Scott Simmons at work:  During Goodguys’ 1989 Jim Davis Memorial Nitro Nationals, the veteran announcer interviewed the late fuel racer’s son, Brent Davis, in Sears Point’s staging lanes. Simmons started announcing Sacramento Raceway events in 1971.  His last on-air gig was a Car Talk radio show on January 15th, only 16 days before he died.  (Photo courtesy Jackson Brothers Video)

He also said that he wanted to devote what little time he had left to getting what he considered to be long-overdue recognition for his father’s role in drag racing.  He was calling for advice about how to best make that happen.  In particular, he hoped that his dad would be considered for induction into the California Hot Rod Hall Of Fame, whose new members are annually elected by the NHRA Motorsports Museum staff and honored at the California Hot Rod Reunion in October. 

“I know I won’t be around to see it happen,” he told me.  “The doctors are giving me three months; I’m thinking I can go another year.  But my dad is in pretty good health, for a guy who’s gonna be 76, so he might make it.  NHRA’s Hall Of Fame doesn’t admit people who are deceased, so it’s got to happen soon, while he’s still around.  This is a man who helped change the course of drag racing.”

When Scott confirmed that he still had enough energy to work his keyboard, I suggested that he type out everything he knew about his dad’s accomplishments.  A couple of weeks later, I received a copy of a three-page, single-spaced letter addressed to “The Committee of the Hot Rod Hall of Fame,” written with the skill of someone who majored in communications in college, as Scott had.  Before I got to the end of Page One, it became apparent that his father had, indeed, been a major player in the sport.  

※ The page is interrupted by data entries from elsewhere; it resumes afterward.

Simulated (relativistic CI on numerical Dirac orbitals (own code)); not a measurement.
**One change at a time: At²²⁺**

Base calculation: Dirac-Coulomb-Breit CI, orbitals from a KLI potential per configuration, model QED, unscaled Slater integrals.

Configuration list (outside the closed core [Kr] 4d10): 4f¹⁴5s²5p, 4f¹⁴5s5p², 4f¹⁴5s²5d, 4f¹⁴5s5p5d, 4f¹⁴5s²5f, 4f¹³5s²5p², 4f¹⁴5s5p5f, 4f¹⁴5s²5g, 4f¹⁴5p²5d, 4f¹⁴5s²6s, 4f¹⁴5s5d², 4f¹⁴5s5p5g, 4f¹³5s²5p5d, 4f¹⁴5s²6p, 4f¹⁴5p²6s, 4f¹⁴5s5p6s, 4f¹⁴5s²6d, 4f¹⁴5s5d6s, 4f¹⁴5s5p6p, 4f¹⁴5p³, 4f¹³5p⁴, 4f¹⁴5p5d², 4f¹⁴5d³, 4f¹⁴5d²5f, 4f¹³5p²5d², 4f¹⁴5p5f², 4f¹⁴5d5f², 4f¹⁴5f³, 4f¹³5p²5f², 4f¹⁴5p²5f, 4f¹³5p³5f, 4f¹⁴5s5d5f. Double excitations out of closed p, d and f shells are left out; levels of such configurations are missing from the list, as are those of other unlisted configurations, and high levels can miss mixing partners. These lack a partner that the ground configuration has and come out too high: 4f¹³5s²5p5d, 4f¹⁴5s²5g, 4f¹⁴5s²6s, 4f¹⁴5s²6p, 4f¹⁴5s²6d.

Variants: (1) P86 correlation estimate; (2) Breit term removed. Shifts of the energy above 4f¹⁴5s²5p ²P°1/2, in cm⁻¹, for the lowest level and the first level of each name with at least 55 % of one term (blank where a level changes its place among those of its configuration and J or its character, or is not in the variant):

I was vaguely familiar with Windjammer Blower Service as a kid growing up in Los Angeles, but not with the name of its founder, Leonard Simmons.  The senior Simmons had been an unknown diesel mechanic until Art Chrisman walked into his employer’s shop one day in 1958, looking for someone to work on a surplus GMC supercharger.  When Leonard learned that Chrisman’s unit would be connected to a Chrysler Hemi, he became intrigued with the challenge of modifying a low-r.p.m. truck blower to withstand the demands of fuel racing.  In March of 1959, Simmons’ first race-car blower powered the Chrisman & Cannon Hustler to victory in what is arguably the most-significant fuel-dragster event in history:  the inaugural U.S. Fuel and Gas Championships, which came to be known as the March Meet.